The plant, known as K-3, was built by the British in the 1930s, allowed to slip into disrepair for three decades under Saddam Hussein, then bombed by the Americans in 1991 and 2003.
Now repairing the refinery and increasing its capacity could be the easy part.
The more difficult job, according to U.S.-led coalition forces, is getting the layers of the Iraqi government to cooperate. On top of that, the coalition must help Iraqi officials transform the centralized planning adopted under the Hussein regime that stifled local initiative.
"The whole mind-set has to change. That's proving to be the longest pole in the tent," said Canadian Brig. Gen. Nicolas Matern, a counterterrorism specialist.

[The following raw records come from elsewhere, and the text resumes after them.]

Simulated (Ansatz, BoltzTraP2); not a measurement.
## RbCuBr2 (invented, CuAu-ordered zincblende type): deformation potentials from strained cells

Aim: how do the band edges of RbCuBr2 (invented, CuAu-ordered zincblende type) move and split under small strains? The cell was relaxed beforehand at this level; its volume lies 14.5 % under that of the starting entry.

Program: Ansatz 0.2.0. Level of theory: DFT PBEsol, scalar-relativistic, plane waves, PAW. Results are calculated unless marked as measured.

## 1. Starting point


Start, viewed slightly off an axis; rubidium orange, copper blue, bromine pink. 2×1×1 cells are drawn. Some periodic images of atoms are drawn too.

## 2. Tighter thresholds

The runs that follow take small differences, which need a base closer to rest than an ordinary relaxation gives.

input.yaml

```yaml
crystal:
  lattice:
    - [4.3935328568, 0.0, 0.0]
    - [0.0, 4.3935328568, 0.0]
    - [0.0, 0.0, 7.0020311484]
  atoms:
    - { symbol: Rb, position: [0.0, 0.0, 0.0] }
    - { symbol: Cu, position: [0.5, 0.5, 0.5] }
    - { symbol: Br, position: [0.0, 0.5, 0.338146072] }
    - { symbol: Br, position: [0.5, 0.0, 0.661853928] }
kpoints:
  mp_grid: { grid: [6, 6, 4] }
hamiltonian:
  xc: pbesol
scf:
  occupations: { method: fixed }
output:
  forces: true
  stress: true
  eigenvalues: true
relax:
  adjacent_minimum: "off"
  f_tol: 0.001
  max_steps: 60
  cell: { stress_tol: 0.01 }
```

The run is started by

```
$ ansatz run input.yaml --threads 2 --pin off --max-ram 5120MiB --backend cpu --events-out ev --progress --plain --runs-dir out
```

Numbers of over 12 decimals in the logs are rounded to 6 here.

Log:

It is a common concern throughout Iraq, where dozens of reconstruction projects, funded in large part by the U.S., are underway. Without Iraqi buy-in, many projects are doomed to flop, officials concede.
"It's an easy task to trash a country," said British Lt. Gen. William Rollo, second in command to U.S. Army Gen. David H. Petraeus. "It's bloody difficult to rebuild it."
Despite its wrecked appearance, K-3, located in the desert about 100 miles northwest of Baghdad, is still functional. It shut down three years ago because of squabbling among Iraqi officials. The workforce remained on the payroll, with many living on site.
With the world's second-largest oil reserves, Iraq is looking at an economic future that's inextricably linked to questions of how to extract the substance from the earth, how to exploit demand and how to divide the profit and other benefits, such as electricity. Oil is also one of the most volatile political disputes among Sunni, Shiite and Kurdish factions.
If K-3 can be revived, perhaps with the help of U.S. contractors, it could provide energy and income for Anbar and decrease the sense of alienation many feel toward the central government in Baghdad.
That alienation is worrisome, they said, because it might provide openings for insurgents seeking to regain control along the Euphrates River corridor.
Some of the power lines streaming from the massive, Soviet bloc-built Haditha Dam toward Baghdad have been destroyed. The chief suspects are Sunni Muslim tribal sheiks who are angry that resources flow from their region to Shiite-dominated Baghdad with little in return.
On paper, the project looks straightforward: Bring crude oil from the Kurdish region in the north by rail or truck to K-3. Refine it into kerosene (for heating oil), naphtha(for road building) or diesel fuel.
Then get the product to a diesel-run power plant at Tahadi or to markets in Syria and Jordan.
A tanker-truck facility and a rail-loading platform are within a few hundred yards of K-3. The rail lines will need repair as will roads and bridges to accommodate 60-ton tanker trucks.
But in a bit of staffing serendipity, two reserve officers from the 3rd Battalion, 23rd Marine Regiment assigned to the area just happen to be oil industry specialists.
Capt. Matt Mayo, an energy consultant, and Maj. Gordon Hilbun, a Royal Dutch Shell executive, have been assigned to the K-3 project. As a technical matter, they said, upgrading K-3 shouldn't be much more difficult than restarting U.S. refineries hit by Hurricane Katrina.
The Marines brought a variety of Iraqi officials to the area recently to view K-3, the truck facility and the rail station. Among them were an Oil Ministry official who had not been in the area for 15 years, a transportation official who only recently emerged from hiding in Syria and Anbar Gov. Mamoun Rasheed.
Rasheed was buoyant. "Yes, it's going to happen," he said. "I want the factory to be running seven days a week, 24 hours a day."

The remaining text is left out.